Heyen v. Safeway Inc.
216 Cal. App. 4th 795
| Cal. Ct. App. | 2013Background
- Heyen, a Safeway assistant manager, sued for unpaid overtime claiming she was nonexempt because she spent most hours on nonexempt tasks.
- Advisory jury awarded Heyen overtime; Safeway appealed alleging error in how hours spent on concurrent exempt/nonexempt tasks were counted.
- Trial court refused Safeway’s concurrent-exempt-task standard and applied a primary-purpose classification of tasks.
- Regulatory framework centered on California Wage Order 7 and IWC standards, with federal 29 C.F.R. provisions incorporated.
- Court concluded Safeway failed to prove Heyen spent more than 50% of time on exempt tasks; judgment for Heyen affirmed.

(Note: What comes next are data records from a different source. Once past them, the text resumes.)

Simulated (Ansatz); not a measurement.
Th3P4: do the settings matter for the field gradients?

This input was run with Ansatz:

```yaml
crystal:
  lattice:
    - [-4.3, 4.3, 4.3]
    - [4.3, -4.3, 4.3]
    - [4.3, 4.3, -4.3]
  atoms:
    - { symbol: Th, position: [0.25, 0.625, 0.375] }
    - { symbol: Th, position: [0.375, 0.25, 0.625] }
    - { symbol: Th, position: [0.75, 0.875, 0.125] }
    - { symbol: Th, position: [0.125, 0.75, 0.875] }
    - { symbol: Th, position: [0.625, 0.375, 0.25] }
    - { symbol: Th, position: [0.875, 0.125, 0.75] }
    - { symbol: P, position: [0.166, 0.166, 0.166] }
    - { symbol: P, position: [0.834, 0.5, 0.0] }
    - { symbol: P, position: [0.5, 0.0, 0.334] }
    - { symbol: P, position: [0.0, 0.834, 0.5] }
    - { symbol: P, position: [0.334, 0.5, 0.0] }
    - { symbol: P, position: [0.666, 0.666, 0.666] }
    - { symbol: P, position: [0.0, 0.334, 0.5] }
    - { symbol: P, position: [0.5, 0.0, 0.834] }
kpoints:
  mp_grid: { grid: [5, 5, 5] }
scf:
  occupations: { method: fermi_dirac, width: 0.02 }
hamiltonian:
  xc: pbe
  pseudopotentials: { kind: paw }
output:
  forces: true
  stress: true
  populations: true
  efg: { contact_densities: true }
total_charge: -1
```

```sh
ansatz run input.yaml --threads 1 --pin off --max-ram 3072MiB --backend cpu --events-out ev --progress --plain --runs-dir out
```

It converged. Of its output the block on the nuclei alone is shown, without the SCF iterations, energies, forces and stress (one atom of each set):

- Key evidence showed managers performed substantial nonexempt work to meet OR and ‘superior service’ requirements.
Issues
| Issue | Plaintiff's Argument | Defendant's Argument | Held |
|---|---|---|---|
| Can concurrent exempt/nonexempt tasks be counted separately | Heyen performed exempt and nonexempt tasks; concurrent work not hybrid exempt. | Managers multitask; concurrent tasks should be counted exempt if primarily managerial. | California law requires task-by-task classification by primary purpose; concurrent-task approach rejected. |
| Was Heyen properly judged nonexempt under realistic expectations | Employer expectations forced nonexempt tasks to be done by managers to meet OR and service. | Exemption depends on actual duties; expectations alone not dispositive if tasks are exempt. | Evidence showed realistic expectations required substantial nonexempt work; trial court correct to consider them. |
Key Cases Cited
- Conley v. Pacific Gas & Electric Co., 131 Cal.App.4th 260 (Cal. App. Dist. 2) (exemption standards; mixed questions of law and fact)
- Ramirez v. Yosemite Water Co., 20 Cal.4th 785 (Cal. 1999) (outside salesperson; realism in exemption analysis)
- Bell v. Farmers Ins. Exchange, 87 Cal.App.4th 805 (Cal. App. Dist. 2) (liberal construction of exemptions; statutory interpretation)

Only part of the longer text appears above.